Let us forget about the two schedules (i.e., the one above and the other below) for the moment and visit our attitude as citizens of a country that got its independence in 1847. Why did Liberia have to go through such embarrassment and humiliation in order to retrieve documentations to provide evidence that the government deposited L$ 18.15 billion new banknotes in 2016, 2017 and 2018? This business transaction is similar to any business transaction that happens every day. For instance, a government, which has a savings account or checking account at a bank, will usually prepare a deposit slip, reflecting the amount to be deposited. A teller at his/her bank, after the deposit transaction, should give a deposit bank receipt, with a date and a number, to the depositor proving that the amount of money reflected on the customer’s deposit slip was the amount deposited into his/her account on that date.
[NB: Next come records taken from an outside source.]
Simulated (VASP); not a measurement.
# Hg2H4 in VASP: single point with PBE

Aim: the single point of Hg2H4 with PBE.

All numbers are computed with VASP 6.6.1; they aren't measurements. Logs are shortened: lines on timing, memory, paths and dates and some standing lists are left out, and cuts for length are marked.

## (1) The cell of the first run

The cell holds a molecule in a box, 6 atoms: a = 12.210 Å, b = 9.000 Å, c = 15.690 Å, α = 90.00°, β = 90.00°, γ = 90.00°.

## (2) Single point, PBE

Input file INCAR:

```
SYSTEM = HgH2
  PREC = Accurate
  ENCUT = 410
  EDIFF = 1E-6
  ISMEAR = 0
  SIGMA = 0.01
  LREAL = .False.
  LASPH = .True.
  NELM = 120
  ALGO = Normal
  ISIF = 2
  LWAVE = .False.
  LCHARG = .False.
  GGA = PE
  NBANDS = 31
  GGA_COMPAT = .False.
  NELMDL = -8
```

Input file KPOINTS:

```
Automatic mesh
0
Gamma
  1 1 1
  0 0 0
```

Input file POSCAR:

|Beg. Cur in Cir.||15,927,925,000||12,755,365,000||10,393,019,000||9,394,317,000|
|End. Cu in Cir||18,889,600,000||15,927,925,000||12,755,365,000|
As per KPMG Audited Financial Statements (2015, 2016, 2017). CBL Annual Report 2018.
In the case of the Liberian L$18.15 billion saga, Liberian officials and/or investigators should have asked the Finance Ministry of Liberia, Central Bank of Liberia and commercial banks of Liberia for documentation since each institution should have some kind of record of new banknotes. Liberian commercial banks have banknotes information because they receive them when the Central Bank of Liberia infuses banknotes (new or old) into the economy. I guess that every three-six years, the government has to infuse new banknotes to replace old and ruined banknotes and/or to infuse new banknotes into the economy to meet government’s needs.
The honorable Minister of Justice of the Republic of Liberia, Cllr. F. Musa Dean and Oversight Commissioner For Enforcement/LCCC, Mr. Charles J. L. Gibson, III signed the Presidential Investigation Team (PIT) Report. Did PIT focus on getting documentation or schedules to prove that the Central Bank of Liberia included the L$18.15 billion within the Liberian Currency Circulation credit account? Was it correct for PIT to deduct L$4,439,027,620 mutilated banknotes (i.e., mutilated or impaired amounts destroyed in 2017 and 2018) from the L$18.15 billion new banknotes in order to determine the amount missing or to be accounted for?
Also, if it is correct to deduct the ruined L$4.44 billion from the L$18.15 billion new banknotes to arrive at the amount to be accounted for, why did PIT not include the L$2.15 billion , amount received from the US $14 million in computing the amount missing? Did PIT obtain collaborating documentations from third parties to authenticate the L$19 billion included within the Liberian Currency Circulation? Did PIT reconcile the L$19 billion included within the Currency Circulation to the Currency Circulation as Central Bank reported in 2016, 2017 and 2018?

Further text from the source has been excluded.